Not sure if this classifies as a security issue or is known, but any user connected via SSH to Labs can use the "last" command and find the IPs of all the recent users on there.
Description
Status | Subtype | Assigned | Task | ||
---|---|---|---|---|---|
Resolved | • bd808 | T172650 "last" command on WMF Labs/Tools allows users to view IPs of other toolforge users | |||
Resolved | • bd808 | T173845 Make potential for others to see IP Address for ssh sessions explicit in Toolforge membership request process | |||
Resolved | • bd808 | T173846 Add warning about ssh ip address visibility to Cloud VPS TOU |
Event Timeline
My initial reaction would be that this is probably working as intended, but I'm not really sure what the privacy model for tool labs is.
Some shared hosting environments do remove or alter tools like last, w, ps, and others that could leak sensitive or semi-sensitive information about other users and processes on the host. To my knowledge, Tool Labs/Toolforge has ever done this. I would be surprised to find out that Toolserver did it either. The information is not made available to the general public. This information is only disclosed to other Toolforge project members.
I think we can probably make this more obvious somewhere in the signup process and/or the on-wiki help.
Wouldn't the idea to remove those options also be up for discussion? There really is absolutely no need for "last" and probably the other commands to be used by "regular users". Toolforge/Labs access is not too hard to get, so anyone could "easily" get access to the sensitive/semi-sensitive information.
This probably needs some more serious discussion about the nature of tenants within Toolforge. Offhand we could set perms on utilities of this kind that do not allow everyone to run them, but roots/admins obviously have need. But their is a long tail of information available about Tool owners to other Tool owners within the ecosystem and I'm not sure our comfort level with that has ever been well defined.
The long tail is really my main concern. If we state that cross user information disclosure should not happen I'm afraid that we will either have to shutdown Toolforge or block significant portions of functionality that current project members use. Using a per-user chroot would certainly break many Toolforge workflows. Finding and removing/chmod'ing all of the things that users chould use to find information on other users and processes without chroot protections seems like a never ending game of whack-a-mole. The environment provides compilers and interpreted languages with easy access to system level apis, so merely chmoding standard system utilities will not be enough to block all cross-process information disclosure.
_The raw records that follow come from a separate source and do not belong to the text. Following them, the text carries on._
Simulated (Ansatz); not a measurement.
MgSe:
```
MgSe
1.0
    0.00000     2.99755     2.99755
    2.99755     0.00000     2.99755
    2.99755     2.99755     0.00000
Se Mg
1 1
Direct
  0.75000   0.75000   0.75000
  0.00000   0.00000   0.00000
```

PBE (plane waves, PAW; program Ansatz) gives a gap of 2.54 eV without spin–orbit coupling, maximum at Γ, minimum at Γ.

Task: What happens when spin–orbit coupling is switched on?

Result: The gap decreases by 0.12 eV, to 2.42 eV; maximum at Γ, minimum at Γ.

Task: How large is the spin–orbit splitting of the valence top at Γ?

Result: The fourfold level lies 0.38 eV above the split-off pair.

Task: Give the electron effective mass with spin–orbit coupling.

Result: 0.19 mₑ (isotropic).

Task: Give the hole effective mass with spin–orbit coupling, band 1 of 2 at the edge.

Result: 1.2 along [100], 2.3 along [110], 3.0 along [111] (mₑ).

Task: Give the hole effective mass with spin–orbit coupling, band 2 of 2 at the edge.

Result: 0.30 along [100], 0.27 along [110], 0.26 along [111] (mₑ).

The original report is about IP address disclosure. I really think the answer to that concern is disclosing that this is a possibility and that individuals who are concerned that their IP address remain undisclosed should either not participate in the Toolforge project as maintainers or take other actions such as the use of TOR or an anonymizing proxy when connecting to Toolforge via ssh.
I wasn't sure if TOR/proxies were permitted while connecting to Toolforge, so if this option is preferred rather than limiting user options, as mentioned above it should be made more clear before registering.
FWIW, I support stating clearly at sign-up time that origin IP addresses are not private when using labs/toolforge. I don't believe we have the resources to fully lockdown all mechanisms of accessing this information, as @bd808 mentions above.
A general notice about the nature of shared platforms that includes the ability for other users to gather connected IP addresses as well as determine status of users and such seems worthwhile.
I think we should remove the restrictive security ACL here. This is a policy and notification issue rather than a sensitive security issue.
who is another such tool IIRC. But I agree we should just make it clearer that such sharing is expected.
Maybe we could consider some extra hop box that only allows normal users to
run SSH, and nothing else?
That would work on bastions I guess, but for toolforge bastions there are some commands more that are needed.
This could be worth forking another task to discuss, but even if we found that this was greatly desired it would probably end up being low priority to implement. As @Luke081515 mentions this would be more likely to be workable for the normal Cloud VPS bastions than for the Toolforge bastions which really are not bastions in any traditional sense and instead are deployment and interactive shell hosts.
There are some (undocumented?) ideas about building a new interactive shell solution for Toolforge that could make isolation between users better not only for privacy but also for resource limit enforcement. That project is not on any concrete implementation timeline yet though.
Account creation in both wikitech.wikimedia.org and Striker now warn of potential for IP address disclosure.